Volcano Projects & Materials for School


With their glowing red lava and impressive explosions, volcanoes are commonly selected for science projects. Projects on volcanoes typically involve research, a paper or poster featuring the findings of the research and a physical model. For an added awe factor, build a chamber into the physical model to allow for live eruptions.


  • The research component of a volcano project is where students gain much of the understanding of the geologic components. Students may wish to select a particular type of the four types of volcanoes: cinder cones, composite volcanoes, shield volcanoes and lava domes. Another option is to choose a particular volcano to research, such as Mauna Kea, the biggest volcano in the world, or Kilauea, one of the world's most active volcanoes. Compile the information learned into either a paper or a poster.

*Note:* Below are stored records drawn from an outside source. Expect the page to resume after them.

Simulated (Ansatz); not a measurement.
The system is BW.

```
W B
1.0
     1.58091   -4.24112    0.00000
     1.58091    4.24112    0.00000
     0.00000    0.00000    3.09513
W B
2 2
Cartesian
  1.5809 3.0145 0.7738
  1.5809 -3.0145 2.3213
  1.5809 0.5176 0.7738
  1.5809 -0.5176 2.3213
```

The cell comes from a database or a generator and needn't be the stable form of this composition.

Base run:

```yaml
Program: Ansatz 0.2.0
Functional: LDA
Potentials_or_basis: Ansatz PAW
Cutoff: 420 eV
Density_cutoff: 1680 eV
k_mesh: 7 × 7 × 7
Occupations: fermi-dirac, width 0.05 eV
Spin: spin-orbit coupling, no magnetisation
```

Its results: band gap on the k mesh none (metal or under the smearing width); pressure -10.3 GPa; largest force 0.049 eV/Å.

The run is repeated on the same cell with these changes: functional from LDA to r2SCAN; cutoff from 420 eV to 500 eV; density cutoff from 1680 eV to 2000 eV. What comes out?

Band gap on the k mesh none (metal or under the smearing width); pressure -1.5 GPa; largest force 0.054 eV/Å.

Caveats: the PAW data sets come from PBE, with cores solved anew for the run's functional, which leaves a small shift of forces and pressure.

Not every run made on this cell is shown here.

  • You do not need to buy a lot of materials to build your own model volcano. The necessities are a square of cardboard for a base and old newspapers or paper scraps and tape to build the volcano. Cove the volcano in a coat of clay, aluminum foil or paper mache, which requires strips of newspaper and liquid starch. Paint is optional. If you are planning on demonstrating an eruption, you will also need a plastic tube, baking soda and vinegar.

Building the Volcano

  • With a square of cardboard as the base, build up a mountain by crumpling newspaper into balls and taping it onto the board. Shape the crumpled paper into the form of a mountain. Cover the newspaper mountain with clay, foil, or paper mache. Leave a hole at the top of the volcano mountain. Use paint and a foam brush to add details and create a realistic looking volcano model.

An Eruption

  • If you choose to include an eruption as part of your volcano project, you need to build an eruption chamber into the model. When building the model, include a plastic tube, such as a short piece of PVC pipe or an empty baby bottle, as the center of the volcano. Build the mountain around the tube and leave the area above the tube open. Fill 1/3 of the tube with baking soda. Add vinegar to the tube when you are ready to see the eruption.